Hull Restoration feels like cheating. Pick this skill, and your ships will magically fix their severe, overhaul-requiring problems mid-flight. Also pretty much all of them will be recoverable as long as you win a fight.
IMO this skill should be toned down somewhat. Right now you'd be a complete idiot not to pick it, which basically makes the Industry skills "mandatory".
Hull Restoration should instead give you a discount on in-dock overhauls to remove d-mods, plus the ship recovery rate should be reduced.
Inb4 "just don't pick it bro": if a skill is officially part of the game, I will pick it. I am not a Catholic nun to exercise self-restraint while playing Starsector. Not picking Hull Restoration also doesn't make sense from a roleplay perspective. What captain would be stupid enough to pass on the "magic ship repair" option?
I disagree - for me hull restoration is a "never" pick unless I'm going for serious Automated Ship deployments. I consider it the weakest capstone by a significant margin.
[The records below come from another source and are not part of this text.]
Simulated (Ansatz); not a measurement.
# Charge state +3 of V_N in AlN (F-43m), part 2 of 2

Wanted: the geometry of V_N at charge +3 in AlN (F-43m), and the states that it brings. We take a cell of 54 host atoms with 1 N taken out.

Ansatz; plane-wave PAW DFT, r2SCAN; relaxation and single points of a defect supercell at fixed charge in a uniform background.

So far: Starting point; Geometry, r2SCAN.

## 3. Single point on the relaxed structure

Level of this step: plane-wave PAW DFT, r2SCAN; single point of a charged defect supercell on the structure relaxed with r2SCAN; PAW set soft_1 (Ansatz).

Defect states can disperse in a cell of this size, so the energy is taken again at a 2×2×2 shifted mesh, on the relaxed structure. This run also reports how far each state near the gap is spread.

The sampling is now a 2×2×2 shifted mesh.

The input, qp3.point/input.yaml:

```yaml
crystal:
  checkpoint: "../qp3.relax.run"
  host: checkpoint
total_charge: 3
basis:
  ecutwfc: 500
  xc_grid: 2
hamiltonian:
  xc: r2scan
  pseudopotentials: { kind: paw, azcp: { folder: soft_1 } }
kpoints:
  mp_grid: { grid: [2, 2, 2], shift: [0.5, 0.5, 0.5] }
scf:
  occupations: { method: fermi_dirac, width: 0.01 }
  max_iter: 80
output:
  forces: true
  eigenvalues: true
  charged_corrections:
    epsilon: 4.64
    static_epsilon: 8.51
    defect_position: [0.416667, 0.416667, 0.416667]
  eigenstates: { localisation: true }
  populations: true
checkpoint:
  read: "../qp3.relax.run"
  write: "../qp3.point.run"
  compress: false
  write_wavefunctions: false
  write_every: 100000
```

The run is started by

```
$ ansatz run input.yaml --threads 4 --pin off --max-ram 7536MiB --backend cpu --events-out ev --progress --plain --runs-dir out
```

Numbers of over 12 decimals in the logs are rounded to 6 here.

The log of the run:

Hull restoration is a QoL boost... but its a QoL boost for something that is low priority and easy. Having a few D mods on ships is fine: the psychological need to have 'perfect' ships is more impactful than 1 or 2 D mods. Once the ship has too many (say 4 or 5) it can be scrapped and a new one bought (or it could be restored, though that is expensive). In that way Hull Restoration provides a decent economic boost, but not a very large ones. Ships are cheap and plentiful compared to combat rewards. If the player snags a high/very high importance contact on a good planet, even capital ships are cheap (contact ships are something like 25% of the regular price I think).
Consider for example losing a destroyer, say an escort sunder, in a fight. A new Sunder costs about 50k (you get the weapons back from recovering, stripping, scrapping, along with some fuel/supplies), but it doesn't need a replacement after a single loss because a few D mods isn't a big deal. So say 3 explosions average before needing a new one, or ~16k credits per pop. That's really not very much, and in most combats a player won't lose very many ships. Even a hard fight with losses is still profitable as bounty payments are generous (especially contact bounties!).
Losing a capital is painful as they are much more expensive - the same metric of 3 losses before replacement gives 100-300k per explosion, a nasty amount! But it should only be in the most dire fights that capitals are lost (IE a fight where the player should have issued retreat orders to run before it got to that point). That's one of the reasons to
have smaller ships, so that they sacrifice themselves before capitals die.
One argument against the above is that the S mods on the ships are lost when they are replaced... but they aren't because the remaining "balance" of bonus XP from the S mods is given when the ship is lost/scrapped. The lifecycle bonus XP of scrapping a ship, buying a new one, and putting the S mods back on is 100% for each S mod.
15% CR for all pristine ships is nice. It frees up an officer skill for normal ships (though CR and potentially hull regen are useful on their own). That and the D mod removal stacks especially well with Automated Ships, because in that case every source of CR is precious and because those ships can't be normally bought.